Um ... government doesn't provide services to rich people? What about, say, the roads they drive on, and the airports they fly in and out of? What about the vast sums the state spends putting out fires that threaten wealthy enclaves in Southern California? What about the public education system, which trains workers for businesses? What about the entire criminal justice system, which exists to a significant extent to prevent poor people from taking rich people's money?
Do you think Sergey Brin and Larry Page would have become Google billionaires if the Internet developed and paid for by the government didn't exist?
No. Federal, state, and local governments all spend money on services for the rich. And by and large, those services don't get cut when budgets are busted, and by and large, the rich don't pay their fair share for the services they get and by and large, nobody in politics talks about that when these nasty decisions get made.
It doesn't have to be this way. Let's just remember that as 900,000 kids lose their health insurance and California becomes, in the words of Mayor Gavin Newsom, the first state in the industrialized world to have no welfare system at all. It doesn't have to be this way.
Cutting services for the poor, as opposed to cutting things rich people want and need, or making them pay a tiny bit more to keep society stable, is a political choice.
The American Federation of State, County, and Municipal Employees just put out a fascinating document looking at alternatives to the governor's cuts including a bunch of things that can be done without the two-thirds vote required to raise taxes. There are, for example, about $2.5 billion worth of useless and wasteful tax loopholes identified by AFSCME that could be closed (hurting the rich, helping the rest of us). That would save a lot of health and welfare programs.

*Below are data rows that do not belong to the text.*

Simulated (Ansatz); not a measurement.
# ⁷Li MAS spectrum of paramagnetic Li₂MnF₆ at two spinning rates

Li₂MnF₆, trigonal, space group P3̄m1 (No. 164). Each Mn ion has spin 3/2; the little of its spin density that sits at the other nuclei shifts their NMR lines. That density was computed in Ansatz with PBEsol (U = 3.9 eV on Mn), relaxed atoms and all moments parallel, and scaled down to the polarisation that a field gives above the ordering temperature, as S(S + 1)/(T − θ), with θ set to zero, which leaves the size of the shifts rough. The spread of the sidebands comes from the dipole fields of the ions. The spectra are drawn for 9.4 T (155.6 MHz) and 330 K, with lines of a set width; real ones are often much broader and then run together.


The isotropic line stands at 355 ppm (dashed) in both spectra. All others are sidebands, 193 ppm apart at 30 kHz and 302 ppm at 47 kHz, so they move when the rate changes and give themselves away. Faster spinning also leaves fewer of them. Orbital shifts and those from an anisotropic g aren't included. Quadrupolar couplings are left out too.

San Francisco has choices, too. Downtown parking fees hit wealthier people; Muni fare hikes are a tax on the poor. A congestion management fee on downtown would overwhelmingly hit wealthier commuters; cuts in public health overwhelmingly hit the poor. The Tenderloin's Community Justice Center hurts low-income people (and helps rich tourists and the hotels scare away the homeless).
The thing that kills me is that some of us have been saying over and over for years and years that the city needs to develop a better tax system (which will require a public vote) to minimize these cyclical crises. And some of us have been pointing out that a public power system would generate several hundred million a year (and that private power is sucking $600 million a year out of the local economy).
Do we have to keep blundering from disaster to disaster? For how long?